Dinie Bouwman with the personnel faction is resolute: either the board of directors guarantees there will be no forced terminations, or her faction refused to issue a positive recommendation about the reorganisation of the Kernfysisch Versneller Institute – Centre for Advanced Radiation Technology (KVI-CART). Board president Jouke de Vries was unable to provide that guarantee, upon which a large majority of the university council said they needed more information in order to formulate a recommendation.
It was a repeat of what happened during the council meeting in January, when the reorganisation announcement was on the agenda as well. The council wanted more insight into the financial situation at the KVI-CART, because the institute staff said it was different from what the RUG board said it was. The exact involvement of the Faculty of Science and Engineering (FSE) and the UMCG also remained unclear. They might be willing to take over staff and material from the institute, but no concrete agreements have been reached.

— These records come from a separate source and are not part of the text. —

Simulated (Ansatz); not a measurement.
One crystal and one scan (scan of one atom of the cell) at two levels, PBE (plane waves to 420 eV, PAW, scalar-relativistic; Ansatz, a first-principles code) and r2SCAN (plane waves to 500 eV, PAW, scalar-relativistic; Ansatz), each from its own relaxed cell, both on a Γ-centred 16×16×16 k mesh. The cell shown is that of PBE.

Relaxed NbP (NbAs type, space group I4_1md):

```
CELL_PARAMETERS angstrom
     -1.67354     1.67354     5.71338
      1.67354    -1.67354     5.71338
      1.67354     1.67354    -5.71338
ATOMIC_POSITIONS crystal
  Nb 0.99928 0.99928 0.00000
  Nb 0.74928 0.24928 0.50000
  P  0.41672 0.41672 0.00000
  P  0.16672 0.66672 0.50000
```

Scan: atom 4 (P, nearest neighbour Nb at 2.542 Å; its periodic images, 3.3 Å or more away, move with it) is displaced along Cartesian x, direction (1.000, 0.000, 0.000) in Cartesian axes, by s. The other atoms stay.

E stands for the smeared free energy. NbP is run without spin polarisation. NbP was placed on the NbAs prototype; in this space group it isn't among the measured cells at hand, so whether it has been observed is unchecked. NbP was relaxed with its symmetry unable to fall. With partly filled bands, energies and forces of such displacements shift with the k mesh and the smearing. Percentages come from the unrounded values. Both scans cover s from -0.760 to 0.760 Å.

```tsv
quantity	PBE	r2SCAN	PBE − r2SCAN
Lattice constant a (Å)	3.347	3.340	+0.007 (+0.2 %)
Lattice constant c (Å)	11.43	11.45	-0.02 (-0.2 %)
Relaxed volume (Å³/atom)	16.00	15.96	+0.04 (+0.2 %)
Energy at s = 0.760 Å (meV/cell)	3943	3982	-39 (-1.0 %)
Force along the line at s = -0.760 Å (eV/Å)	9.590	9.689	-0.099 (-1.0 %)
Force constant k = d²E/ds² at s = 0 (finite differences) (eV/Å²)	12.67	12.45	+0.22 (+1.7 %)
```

The council has since received the financial information. The institute is indeed in the red, but that’s mainly due investments that have been made in particle accelerator AGOR – partially at the insistence of the RUG board. Moreover, the budget looked like it would be in the black in the future, Dirk-Jan Scheffers with the personnel faction concluded. ‘It doesn’t seem like reorganisation is necessary to solve the current financial problems.’
The UMCG won’t give a definitive answer about taking over the research groups or the particle accelerator. And while FSE can take over the astrophysics group, they refuse to promise to do the same for the nuclear physics. For the staff delegates and most of the students on the council – only De Vrije Student is positive about the need for reorganisation – that means too many things are left up in the air. They want to hold off until the UMCG publishes a research report and want ‘a realistic scenario about what we’re heading towards’, according to Bouwman.
Board of directors vice president Jan de Jeu called the current situation ‘kind of a catch-22’. The council won’t issue a positive recommendation on the reorganisation until they receive further information, but De Jeu says this information can’t be gathered until the process of reorganisation has been started.
In order to research the future of the KVI-CART, the board of directors wants the announcement approved as soon as possible. By continuing to refuse to issue a positive recommendation, the council is ‘taking on the role of the board’, says president De Vries. ‘Sure, the university council is there to monitor us, but they shouldn’t try to manage the university themselves.’
‘Not wasting money’
‘It clear that we have a difference in opinion’, Bouwman responded. ‘We don’t think the situation is dire enough to deviate from the promises made to the KVI-CART in the strategic plan of 2016. They’re not wasting money; they’re doing good work.’
Next month, when the council has had a chance to read the UMCG report, the reorganisation announcement will be on the agenda again.